Credit Risk. The Fund’s investments are subject to the risk that issuers and/or counterparties will fail to make payments when due or default completely. If an issuer’s or counterparty’s financial condition worsens, the credit quality of the issuer or counterparty may deteriorate, making it difficult for the Fund to sell such investments. Changes in an issuer’s credit rating or the market’s perception of an issuer’s creditworthiness may also affect the value of an investment in that issuer.
Debt Securities Risk. The Fund invests in debt securities, such as bonds and certain asset-backed securities, that involve certain risks, including:
Call Risk. During periods of falling interest rates, an issuer of a callable bond held by the Fund may “call” or repay the security before its stated maturity, and the Fund may have to reinvest the proceeds in securities with lower yields, which would result in a decline in the Fund’s income, or in securities with greater risks or with other less favorable features.

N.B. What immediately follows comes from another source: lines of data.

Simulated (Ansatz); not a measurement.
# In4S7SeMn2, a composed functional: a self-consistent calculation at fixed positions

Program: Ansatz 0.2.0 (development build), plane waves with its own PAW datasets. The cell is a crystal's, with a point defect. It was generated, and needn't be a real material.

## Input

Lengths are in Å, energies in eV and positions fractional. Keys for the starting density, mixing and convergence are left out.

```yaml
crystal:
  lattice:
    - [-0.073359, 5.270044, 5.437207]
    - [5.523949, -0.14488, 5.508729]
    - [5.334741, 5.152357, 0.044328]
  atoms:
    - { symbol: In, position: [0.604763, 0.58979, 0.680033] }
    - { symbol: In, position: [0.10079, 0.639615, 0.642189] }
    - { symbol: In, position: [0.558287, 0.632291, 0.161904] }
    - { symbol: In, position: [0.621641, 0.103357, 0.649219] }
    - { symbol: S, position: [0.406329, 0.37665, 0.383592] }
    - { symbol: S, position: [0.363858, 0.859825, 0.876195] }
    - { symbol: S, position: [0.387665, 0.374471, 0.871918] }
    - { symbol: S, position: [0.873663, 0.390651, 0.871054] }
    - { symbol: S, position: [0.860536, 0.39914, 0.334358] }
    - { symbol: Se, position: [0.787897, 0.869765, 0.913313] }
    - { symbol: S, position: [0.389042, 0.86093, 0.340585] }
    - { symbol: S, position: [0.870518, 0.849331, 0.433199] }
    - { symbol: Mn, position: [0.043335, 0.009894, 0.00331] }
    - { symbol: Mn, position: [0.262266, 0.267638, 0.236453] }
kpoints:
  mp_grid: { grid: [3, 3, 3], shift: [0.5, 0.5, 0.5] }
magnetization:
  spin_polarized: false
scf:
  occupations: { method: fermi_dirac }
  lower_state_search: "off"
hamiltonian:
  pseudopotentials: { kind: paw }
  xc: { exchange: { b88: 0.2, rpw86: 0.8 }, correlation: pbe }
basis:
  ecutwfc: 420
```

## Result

Event Risk. Event risk is the risk that corporate issuers may undergo restructurings, such as mergers, leveraged buyouts, takeovers, or similar events financed by increased debt. As a result of the added debt, the credit quality and market value of a company’s bonds and/or other debt securities may decline significantly.
Extension Risk. When interest rates rise, certain obligations will be repaid by the obligor more slowly than anticipated, causing the value of these securities to fall. Rising interest rates tend to extend the duration of securities, making them more sensitive to future changes in interest rates. The value of longer-term securities generally changes more in response to changes in interest rates than the value of shorter-term securities. As a result, in a period of rising interest rates, securities may exhibit additional volatility and may lose value.
ETF Risks.
APs, Market Makers, and Liquidity Providers Concentration Risk. The Fund has a limited number of financial institutions that may act as APs. In addition, there may be a limited number of market makers and/or liquidity providers in the marketplace. To the extent either of the following events occur, Shares may trade at a material discount to NAV and possibly face delisting: (i) APs exit the business or otherwise become unable to process creation and/or redemption orders and no other APs step forward to perform these services; or (ii) market makers and/or liquidity providers exit the business or significantly reduce their business activities and no other entities step forward to perform their functions.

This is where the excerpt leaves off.